THE case for buying the dollar looks stronger than the argument for further weakness.
The world's currency markets are in an uneasy equilibrium. There is a collective shunning of the dollar, reflected in its weakness against other developed economies' currencies and in the rising dollar price of gold.
In late 2008, gold rose because of the uncertainty accompanying the banking crisis, while its strength in 2009 is more related to fears that inflation will debase the value of paper currencies.
In particular, the 20% rise since the end of August (a period of rising confidence in global markets) has been linked to stories that the world's central banks (especially China’s and India’s) wish to diversify their foreign exchange reserves away from the US dollar, in which they are alleged to be losing faith.
Although there is some logic behind the mistrust of paper currencies at a time when many central banks (notably the US and the UK) are increasingly printing currency to boost growth, it is not clear why the dollar should be singled out. The US economy has grown faster than Europe, the UK or Japan for three out of the past four years and is forecast to grow at twice their rate in 2010. Growth in emerging economies such as China is more vigorous, raising questions about why the Chinese authorities do not permit their currency to rise against the dollar.
However, relative economic performance seems a poor reason to be selling the dollar against the currencies of the mature economic regions. The UK economy faces an awkward transition from growth driven by government spending and consumer debt accumulation, suggesting that the currency will need to stay competitive to turbo-charge the manufacturing sector.
Sterling is some 15% lower than its level in early 2008, but has bounced 15% since its lows in early 2009. The euro is trading within 5% of its all-time high against the dollar, yet the Eurozone is expected to grow at barely 1% in 2010, while the yen is trading at its highest level against the dollar for 15 years, at a time when its economy is among the weakest of the developed world and deflation is rife.
Given this litany of economic mediocrity, the case for buying the dollar looks stronger than the argument for further weakness.

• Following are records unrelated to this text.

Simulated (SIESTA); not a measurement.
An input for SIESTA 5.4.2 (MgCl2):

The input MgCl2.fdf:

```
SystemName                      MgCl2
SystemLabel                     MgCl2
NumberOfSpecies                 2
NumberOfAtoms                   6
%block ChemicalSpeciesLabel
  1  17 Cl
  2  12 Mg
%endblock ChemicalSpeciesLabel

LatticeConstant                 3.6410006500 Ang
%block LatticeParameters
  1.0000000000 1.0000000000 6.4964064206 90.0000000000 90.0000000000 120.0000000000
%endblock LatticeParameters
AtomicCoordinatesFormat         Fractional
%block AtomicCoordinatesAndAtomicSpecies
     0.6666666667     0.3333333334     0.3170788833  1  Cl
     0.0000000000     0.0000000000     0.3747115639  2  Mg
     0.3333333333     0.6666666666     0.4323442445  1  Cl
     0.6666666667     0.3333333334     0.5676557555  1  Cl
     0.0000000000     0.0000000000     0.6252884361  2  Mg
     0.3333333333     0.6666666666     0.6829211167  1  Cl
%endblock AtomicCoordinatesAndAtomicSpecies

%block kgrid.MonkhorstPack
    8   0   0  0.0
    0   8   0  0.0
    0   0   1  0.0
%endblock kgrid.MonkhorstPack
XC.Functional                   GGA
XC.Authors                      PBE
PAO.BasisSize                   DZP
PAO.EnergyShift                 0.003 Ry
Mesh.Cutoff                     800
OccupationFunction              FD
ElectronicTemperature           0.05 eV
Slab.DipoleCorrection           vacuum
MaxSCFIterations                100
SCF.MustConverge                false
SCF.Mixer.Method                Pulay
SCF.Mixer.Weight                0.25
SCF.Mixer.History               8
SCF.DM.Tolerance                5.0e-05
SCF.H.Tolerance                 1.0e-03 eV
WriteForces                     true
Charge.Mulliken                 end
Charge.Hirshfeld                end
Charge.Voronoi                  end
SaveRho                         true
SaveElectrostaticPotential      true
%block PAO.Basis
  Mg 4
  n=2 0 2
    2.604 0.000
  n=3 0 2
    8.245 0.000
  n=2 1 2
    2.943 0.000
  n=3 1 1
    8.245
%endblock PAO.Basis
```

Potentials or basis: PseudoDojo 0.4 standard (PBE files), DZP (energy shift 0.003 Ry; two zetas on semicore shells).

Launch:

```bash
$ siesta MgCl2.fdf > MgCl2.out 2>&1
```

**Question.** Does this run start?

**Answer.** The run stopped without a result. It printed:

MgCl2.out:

The missing ingredient is confidence that the US government is willing to act on its verbal assurances that it wants a strong (or at least stable) currency. The perception is that, when its economy is weak, the US is quite happy to use dollar weakness as a springboard. This has periodically carried it to cheap levels in the past, from which it has subsequently recovered. If the US hits the market's forecast of 2.5% growth in 2010, while other G7 economies deliver only half that, it might not take much for sentiment to change.
We should not be surprised if currency markets deliver a shock to the system in coming months. If this includes the Chinese allowing their currency to appreciate, it would help in rebalancing global growth from the indebted West towards the savings-rich East and make the current economic recovery look more sustainable.